Some Kiwi brands are attracting their global customers back to the source of their product, creating new customer experience touch-points as well as fuelling tourism.
Companies exporting products ‘made from NZ’ are seeing their customers make pilgrimages to experience NZ brands at the source, connecting with the origins of the product.
Tourists have journeyed to previously ignored parts of our landscape thanks to Lord of the Rings. Now they are visiting high country sheep stations to come face to face with the sheep whose fleece they have been wearing. More than 10,000 people worldwide have traced their merino garment right back to the sheep station here in NZ where the wool was sourced using Icebreaker’s ‘baacode’ trace-ability technology.
Last week an American man whose leg was saved from amputation by a Manuka Honey dressing has been to visit the apiary here to ‘meet the people who changed his life’.
With an increasing number of global NZ brands trading on the unique geography and natural resources of our country we could see more tourism based on these brand pilgrimages.

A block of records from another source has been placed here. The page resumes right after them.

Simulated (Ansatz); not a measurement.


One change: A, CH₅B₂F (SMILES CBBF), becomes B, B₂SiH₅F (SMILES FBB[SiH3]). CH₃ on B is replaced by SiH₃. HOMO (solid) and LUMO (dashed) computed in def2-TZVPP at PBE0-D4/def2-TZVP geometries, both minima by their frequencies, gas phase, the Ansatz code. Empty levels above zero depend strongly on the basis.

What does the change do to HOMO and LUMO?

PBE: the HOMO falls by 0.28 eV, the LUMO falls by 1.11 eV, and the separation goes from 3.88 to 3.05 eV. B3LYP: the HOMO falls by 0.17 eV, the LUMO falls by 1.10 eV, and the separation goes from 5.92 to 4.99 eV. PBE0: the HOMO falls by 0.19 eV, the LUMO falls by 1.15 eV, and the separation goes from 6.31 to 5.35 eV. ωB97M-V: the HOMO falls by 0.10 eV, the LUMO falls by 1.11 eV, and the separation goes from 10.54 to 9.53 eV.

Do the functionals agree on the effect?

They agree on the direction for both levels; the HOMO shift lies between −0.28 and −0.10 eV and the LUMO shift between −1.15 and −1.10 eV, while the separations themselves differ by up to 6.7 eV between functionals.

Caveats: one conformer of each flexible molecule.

Blinded by mass production, availability, and homogenous strip mall shopping, today’s discerning consumers seek authenticity of products and experiences. Providing a traceable origin and conveying the authentic root of the product seems to be winning Icebreaker wearers over, so will 42below vodka devotees visit glacial springs where the magic brew is sourced, virtually, then in person?
What sort of experience are people expecting when they arrive, traditional retail or a gumboots-and-Hilux adventure into the depths of our countryside, both, or something completely different?
In an experience economy, opportunity awaits those who seek to understand their customers motivations, then define and create the types of experiences and touch points these ‘authenticity seeking’ visitors are drawn to.